Kiwi bodybuilding model Amy Lee Summers reveals the meals behind the muscle

A top Kiwi fitness model and champion bodybuilder says it's not the training that's the hardest part of competing - it's the diet. 

Amy Lee Summers, 27, skyrocketed to success after entering the WBFF Bikini Diva World Championships in Las Vegas without any previous bodybuilding experience, only to take first place against competitors across the world.

"It was an incredible achievement and such a big stage for me to jump on," Summers says. "Taking out first place was amazing." 

Summers is now heading across the ditch, to participate in WBFF Australia International Pro on the Gold Coast. 

In a video the model filmed for Newshub, she reveals the hardest part is managing her food, firstly for the "three or four months dieting" for worlds, and then seven weeks between worlds and the Australian comp.

"Everything's weighed and everything's measured - there's no cheating," she revealed. 

"So constantly, when you're out and about or at social occasions, you're not able to eat any of the food that's there."

She says the best thing you can do "is stay prepared". 

"I have my little six-pack bag, I have all my meals inside the bag, and I keep that with me all the time."

The athlete faces a gruelling day every day, beginning with a 45-minute fasted cardio workout in the morning, before cracking into breakfast: mince and green beans.  

"Then I go into my weights session then I have my kumara and chicken. For dinner I'm currently having fish and pumpkin," she says.

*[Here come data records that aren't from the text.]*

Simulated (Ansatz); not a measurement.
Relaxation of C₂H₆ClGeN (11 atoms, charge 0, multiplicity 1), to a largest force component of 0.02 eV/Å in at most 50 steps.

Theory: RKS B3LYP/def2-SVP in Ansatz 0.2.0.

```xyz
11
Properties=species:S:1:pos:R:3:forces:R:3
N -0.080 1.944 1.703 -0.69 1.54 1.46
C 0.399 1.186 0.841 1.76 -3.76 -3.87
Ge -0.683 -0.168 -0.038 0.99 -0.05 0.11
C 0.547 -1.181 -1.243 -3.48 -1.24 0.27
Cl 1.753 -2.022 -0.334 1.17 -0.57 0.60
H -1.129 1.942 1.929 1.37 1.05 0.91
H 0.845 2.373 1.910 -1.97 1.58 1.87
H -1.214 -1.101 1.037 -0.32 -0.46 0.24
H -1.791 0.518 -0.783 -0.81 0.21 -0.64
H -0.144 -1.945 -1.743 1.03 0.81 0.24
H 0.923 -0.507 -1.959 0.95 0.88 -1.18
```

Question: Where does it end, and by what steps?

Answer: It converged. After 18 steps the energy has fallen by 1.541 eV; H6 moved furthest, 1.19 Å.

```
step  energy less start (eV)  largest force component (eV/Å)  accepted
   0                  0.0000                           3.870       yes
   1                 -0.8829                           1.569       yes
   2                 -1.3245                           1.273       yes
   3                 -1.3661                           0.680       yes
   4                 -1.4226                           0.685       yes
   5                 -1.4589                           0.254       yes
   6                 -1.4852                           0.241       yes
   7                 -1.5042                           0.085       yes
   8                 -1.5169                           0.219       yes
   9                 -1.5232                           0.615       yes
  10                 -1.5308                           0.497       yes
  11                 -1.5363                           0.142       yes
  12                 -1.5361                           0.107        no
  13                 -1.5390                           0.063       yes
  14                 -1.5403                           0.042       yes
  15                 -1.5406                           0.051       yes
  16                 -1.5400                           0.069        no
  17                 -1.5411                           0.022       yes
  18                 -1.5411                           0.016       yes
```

"People don't quite realise the training is really hard, but so is the dieting. It's as much of a mental game as it is a physical game."

Summers says she even "dreams about food". 

"A couple of nights ago I had dreams about eating Squiggles biscuits."

Summers says she is constantly asked what she's going to indulge in as her 'cheat meal' when the competitions are over - a "big decision" after dieting for almost half a year.  

"I definitely have a sweet tooth, and I definitely miss ice cream and chocolate."

Summers says her biggest tip for anyone wanting to compete would be "to find the right trainer and nutritionist" and to "spend time building the muscle". 

"I've really pushed my body and mind, and its really made me appreciate and understand you can achieve anything. There's so much more that you can do if you really focus and put 110 percent into it. 

"You can get the results if you're ready and you're going to commit."